Mbugua v Republic [2022] KEHC 3037 (KLR)
Full Case Text
Mbugua v Republic (Criminal Appeal 053 of 2021) [2022] KEHC 3037 (KLR) (Crim) (4 May 2022) (Judgment)
Neutral citation: [2022] KEHC 3037 (KLR)
Republic of Kenya
In the High Court at Nairobi (Milimani Law Courts)
Criminal
Criminal Appeal 053 of 2021
LN Mutende, J
May 4, 2022
Between
James Richard Mbugua
Appellant
and
Republic
Respondent
(Being an Appeal arising from the original charge in Traffic Case No. 3208 of 2019 at Chief Magistrates Court Kibera by Hon. W. Lopokoiyit. – RM)
Judgment
1. James Richard Mbugua, the Appellant was charged as follows:(i)Causing death by dangerous driving contrary to Section 46 of the Traffic Act, Cap 403 Laws of Kenya. Particulars being that on the 30th day of January 2019 at about 0510 hours along Kapenguria road within Nairobi County, being the driver of motor vehicle registration Number KCM 239A Make Isuzu Bus did drive the said motor vehicle in manner which was dangerours to the public and other road users, whereby he hit a pedestrian (Juvenile) namely Emmanuel Mwaniki who died on the spot.(ii)Failing to report an accident contrary to Section 73(3) as read with Section 75 of the Traffic Act, Cap 403 laws of Kenya. Particulars being that on the 30th day of January 2019 at about 0510 hours along Kapenguria road within Nairobi, being the driver of motor vehicle registration Number KCM 239A Make Isuzu Bus, failed to report to police a fatal accident involving his motor vehicle and a pedestrian.

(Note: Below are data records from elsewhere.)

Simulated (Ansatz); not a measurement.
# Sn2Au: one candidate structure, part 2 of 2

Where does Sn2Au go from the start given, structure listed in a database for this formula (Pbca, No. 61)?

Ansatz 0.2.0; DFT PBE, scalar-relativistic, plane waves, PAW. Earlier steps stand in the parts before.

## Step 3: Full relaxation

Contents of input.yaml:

2. The prosecution which presented the case, in an endeavor to prove it to the required standard called witnesses to testify. After the fourth witness testified before Hon. B. Ombewa, he was transferred and Hon. Lorot succeeded him. Pursuant to the law, he complied with Section 200 of the Criminal Procedure Code(CPC) where the accused person (Appellant herein) opted to proceed with the case from where it had reached. However, the matter did not proceed before him. He was succeeded by Hon. W. Lopokoiyit and Counsel representing the accused applied for the matter to be heard afresh. But, the trial magistrate opined that directions had been taken under Section 200 of the CPC and echoed the directions which had been given.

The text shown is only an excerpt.